How did a Typhoon nearly 500 years ago change history? What do Portuguese mariners have to do with my wife’s love of baking? And just how did a cake from the other side of the world help to transform the fortunes of a sleepy fishing village in Japan?

A Twist of Fate and a Slice of Cake

In 1543, two or three Portuguese mariners washed up in Japan. On Tanegashima island, to be precise, off the southwest tip of Kyushu. They were aboard a Chinese Junk on their way to Ning Po when their ship was blown off course by a powerful typhoon. Looking around their junked junk, desperate for something to trade, all they had were matchlock guns and some castella cakes. The Japanese liked both. 

These nanban-jin, or southern barbarians, could stay.

Rise of Nagasaki

In 1571, Nagasaki was given to the Portuguese as a point of entry into Japan. They could stay, they could trade, and they could develop relations. They did all those things and more. 

They transformed Nagasaki from a small fishing village into a powerhouse centre of trade and religion with gold, silk, tin and Christianity.

But Nagasaki became the centre of something else too, and in true Japanese tradition – it still is.

Rise of Kasutera

As the Portuguese developed trade and converted people to Christianity, the local bakers developed castella cake.

Pronounced Kasutera in Japanese (カステラ). This foreign cake, or nanbangashi was good. It wasn’t perfect, though, and could be improved to become something truly special. To become wagashi, or a Japanese cake.

Back in Portugal Castela cake, or pão de ló (or even pão de Castela), was baked in casks, which were sealed with horse manure. So, first things first – Japanese bakers ditched the horse manure! Next, attention was turned to the eggs. There’s beating eggs, and then there’s really beating the eggs. The local bakers really beat the eggs to create a meringue second to none. 

Ovens weren’t a thing in Japan at the time, and these cakes needed an oven. No problem; the locals invented an ingenious kiln called a hiki gama. A cylindrical oven in which your cake was placed. Coals were placed at the bottom and also on a lid covering the oven’s top. A fantastic thing, and used until the 1950s!

Bakers would poke at the cake mixture using bamboo sticks to keep air bubbles from forming, creating a fine luxurious texture. As cooking appliances and processes were refined, they began using a wooden frame without a bottom to ensure cakes were evenly cooked and an even rise. 
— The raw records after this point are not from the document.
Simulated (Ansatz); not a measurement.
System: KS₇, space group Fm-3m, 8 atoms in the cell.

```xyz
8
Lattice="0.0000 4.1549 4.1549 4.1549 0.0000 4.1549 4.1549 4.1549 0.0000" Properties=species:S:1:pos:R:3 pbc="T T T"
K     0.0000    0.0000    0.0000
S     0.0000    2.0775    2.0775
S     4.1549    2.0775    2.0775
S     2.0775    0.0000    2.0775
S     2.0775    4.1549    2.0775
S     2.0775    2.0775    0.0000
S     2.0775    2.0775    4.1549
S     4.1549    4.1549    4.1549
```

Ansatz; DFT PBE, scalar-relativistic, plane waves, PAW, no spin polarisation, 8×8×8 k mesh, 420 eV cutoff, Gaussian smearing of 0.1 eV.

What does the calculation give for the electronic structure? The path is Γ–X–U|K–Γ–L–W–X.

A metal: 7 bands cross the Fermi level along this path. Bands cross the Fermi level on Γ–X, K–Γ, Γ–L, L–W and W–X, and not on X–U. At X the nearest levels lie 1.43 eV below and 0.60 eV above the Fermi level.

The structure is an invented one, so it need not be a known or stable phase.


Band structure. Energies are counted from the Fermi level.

They showered the cake with attention as its popularity increased. Every aspect of its creation was scrutinised in fine detail, and as with most things the Japanese do, they chased perfection. 

As a result, Japanese kasutera rose to heights other sponges could only dream of; they have a delicate springy texture that is lovely to bite down into. A crisp sugar crunch on the bottom, where the sugar has settled during cooking.

Cooked at a lower temperature than usual for this style of cake and for longer, kasutera remains moist and retains that soft, smooth texture.

Once done, it’s sliced up while still hot and packaged immediately. For something with only four basic ingredients, it is genuinely amazing.

Kasutera comes in many forms now, but traditionally they are baked in large, meter-long blocks. Imposing cakes to look at, but striking with deep brown exteriors and golden interiors. Soft and airy to eat. 


To me, kasutera is very much a part of the Japanese experience.

Daichi

End of the Portuguese

In 1639 Japan enacted the sakoku, or closed country, a policy which forbade all Portuguese from entering the land. A Portuguese embassy returned to Japan in 1640, hoping to reopen trade and relations, but was promptly executed. Perhaps they hadn’t brought cake!

Nothing would be the same for Japan after sakoku, but the cake would become a symbol of Nagasaki, if not the country. It’s eaten at festivals and ceremonies and is ubiquitous in the cake stalls that occupy department stores. I even picked up a spectacular kasutera cake from a pop-up shop in a train station in Chiba prefecture recently. 

Far Reaching

It’s interesting how, occasionally, two things collide to create something incredible and perhaps unexpected. The Portuguese with their manure-sealed sponge cakes, and the Japanese with their relentless pursuit of delicious food and meticulous ingenuity in making it.

The first thing my wife-to-be ever made for me was kasutera. She was brought up on it, and it sowed the seeds for a love of baking that continues to this day. 

She makes kasutera exceptionally well and could do so even as a child. The one she baked for me when we first met was life-affirmingly wonderful – like no sponge cake I’d ever had before. It took just one bite to know that she was the one for me and lucky for me, she is still baking me cakes!

So it was for the Japanese. Portuguese muskets may have changed the country forever, but the influence of kasutera cannot be underestimated. 

The guns are long gone, and so is feudal Japan, but the cakes popularity rises on. Bringing simple joy to millions of people.

A Final Thought

Nagasaki is a wonderful place which has seen a lot of history. For obvious reasons, however, it is mostly looked at through one lens. To anyone who visits, a trip to the Atomic Bomb Museum is an important must. 

But when you visit remember that there is more to this incredible place than just that. Nagasaki is home to the best kasutera in Japan and to me, kasutera is very much a part of the Japanese experience. 

The story of its success, its transformation from something foreign to something quintessentially Japanese, is part of why I love Japan so much, and it’s not untypical.

So come to Nagasaki and munch kasutera. Step into one of the famed shops and celebrate the city’s history of confection perfection. You won’t be disappointed. 

After all, it’s a cake that changed a city, a nation and the author’s life. And you never know – it might just change yours.